In Rust we don’t have to free the memory, despite that it’s on the heap. The memory will automatically be dropped when we exit the scope. In this case the scope is the end of the function, however we can define a scope in the middle of a function.

Scoping is not the main reason that ownership is awesome, and automatic deallocation of variables on the heap that exit the scope are not brand new. However it is important to understand scoping when we start to talk about ownership.

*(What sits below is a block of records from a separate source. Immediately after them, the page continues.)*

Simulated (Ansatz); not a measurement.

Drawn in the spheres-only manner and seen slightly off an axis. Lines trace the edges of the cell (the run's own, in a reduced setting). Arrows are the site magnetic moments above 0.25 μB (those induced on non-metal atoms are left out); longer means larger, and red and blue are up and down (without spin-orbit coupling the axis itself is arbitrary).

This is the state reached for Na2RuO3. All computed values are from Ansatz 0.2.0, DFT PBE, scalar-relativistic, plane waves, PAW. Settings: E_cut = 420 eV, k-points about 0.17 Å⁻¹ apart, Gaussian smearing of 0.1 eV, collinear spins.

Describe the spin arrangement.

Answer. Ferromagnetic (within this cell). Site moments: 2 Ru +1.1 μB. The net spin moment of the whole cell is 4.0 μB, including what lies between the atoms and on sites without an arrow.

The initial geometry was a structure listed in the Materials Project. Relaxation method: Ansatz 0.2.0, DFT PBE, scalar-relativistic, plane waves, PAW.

In the simple example above it’s really easy to tell where the value should be deallocated, so in C it’s just about remembering to put the function call at the end of the scope. However when we start to get into multithreaded scenarios, where values should be deallocated isn’t obivious anymore. Especially if several threads are writing and/or reading to the same memory location. We can’t know when all the threads are done with the data, hence memory management becomes a bigger challange. This is where the second rule of ownership comes into play; there can only be one owner at a time.

A single owner per variable

The second rule of ownership states that: there can only be one owner at a time. In practical terms, this means that there can only be one variable which actually controls the data. This means that if we transfer data to a new variable, that will be the new owner of the data. Hence some code that we would think would work, doesn’t work in Rust:

let string = String::new("Hello world");
let new_string = string;

println!("{}", string); // Error: use of moved value

This is a piece of code that would normally work in most programming languages, however Rust doesn’t let you compile this code. This is because String is a construct which is stored on the heap, and hence when we allocate string to new_string, we actually don’t copy the values to a new place on the heap. What happens is that we give new_string the value on the heap, and string gives away ownership of the variable. This means that this value is moved to a new owner.

We could also copy the string on the heap, and then have two identical variables, but then we have to tell Rust that we want to copy our variable. This makes us inherently prevent unecessary copying of values on the heap, which might take a long time. The way we would clone the data on the heap is through the clone-method. This way we are fully aware when we might do expensive memory copying.

let string = String::new("Hello world");
let new_string = string.clone();
                     // ^ Duplicates values on the heap

println!("{}", string);

The idea that data has a single owner will cause us to think about where are data is defined, and use data in an efficient manner.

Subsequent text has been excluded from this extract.